Before I got published, I was too impatient and too practical to get involved in a creative writing program. And from what I've just read in one of those academic mailouts to graduate students and teachers of creative writing, I'm better off to have learned writing by reading and writing by myself.

One of the articles in this mailout I'm referring to suggested that students write a bio of the characters they are trying to breathe life into: physical characteristic, political and religious persuasions, family connections, etc.--you get the drift. It's no wonder that so many of these students stay on at universities till their false teeth clack, while reading yet another failed story for the teachers and other students to GONG--another F. They are writing characters born on paper rather than born from flesh. Real characters are born from real people.

I'm not suggesting that you write about your family and friends, but I am suggesting that you write about their types. Nadine Gordimer, loosely paraphrased, in a recent NEW YORK TIMES REVIEW OF BOOKS, said that it would be impossible to create the actual person you're using as a pattern. How can you know exactly what that person thinks and feels and does in private? So there is no danger of creating an actual person. And yet by using a real person as a guideline for a character, you end up with a human-like character.
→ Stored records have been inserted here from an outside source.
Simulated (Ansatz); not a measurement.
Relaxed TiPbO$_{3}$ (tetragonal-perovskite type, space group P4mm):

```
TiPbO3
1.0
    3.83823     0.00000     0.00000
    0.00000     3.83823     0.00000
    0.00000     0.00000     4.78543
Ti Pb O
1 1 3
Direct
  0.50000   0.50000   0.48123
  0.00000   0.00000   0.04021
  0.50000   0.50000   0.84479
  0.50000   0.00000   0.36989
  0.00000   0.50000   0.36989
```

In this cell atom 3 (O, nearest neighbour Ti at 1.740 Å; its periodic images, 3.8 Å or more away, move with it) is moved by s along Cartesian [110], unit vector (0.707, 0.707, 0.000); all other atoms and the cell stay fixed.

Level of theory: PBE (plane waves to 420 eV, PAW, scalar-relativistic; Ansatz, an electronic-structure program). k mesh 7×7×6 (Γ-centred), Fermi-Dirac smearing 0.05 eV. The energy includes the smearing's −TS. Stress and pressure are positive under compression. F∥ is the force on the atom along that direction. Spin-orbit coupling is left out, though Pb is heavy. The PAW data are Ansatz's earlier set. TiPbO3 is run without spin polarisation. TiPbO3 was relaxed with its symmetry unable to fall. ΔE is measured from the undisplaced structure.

But how do you get into the skin of a character? By imagining how that person you are basing your character on would think and feel and react in a given situation. Curiosity is the cure. Before I began writing PAWPAW PATCH, I became obsessed with wondering what it would be like to be a small-town hairdresser. To be that popular and in demand. I'd never done hair in my life, except my own. But I wanted to live in that world, in that cottage beauty shop. I wanted to be Chanell--a bit glamorous, a bit world-wise, always the focus of her customers. I wondered what would happen if her popularity turned around and suddenly, because of some rumor I didn't yet know, her customers deserted her. How would she handle the rumor? I often write about women who are as passionate about their professions as I am about writing.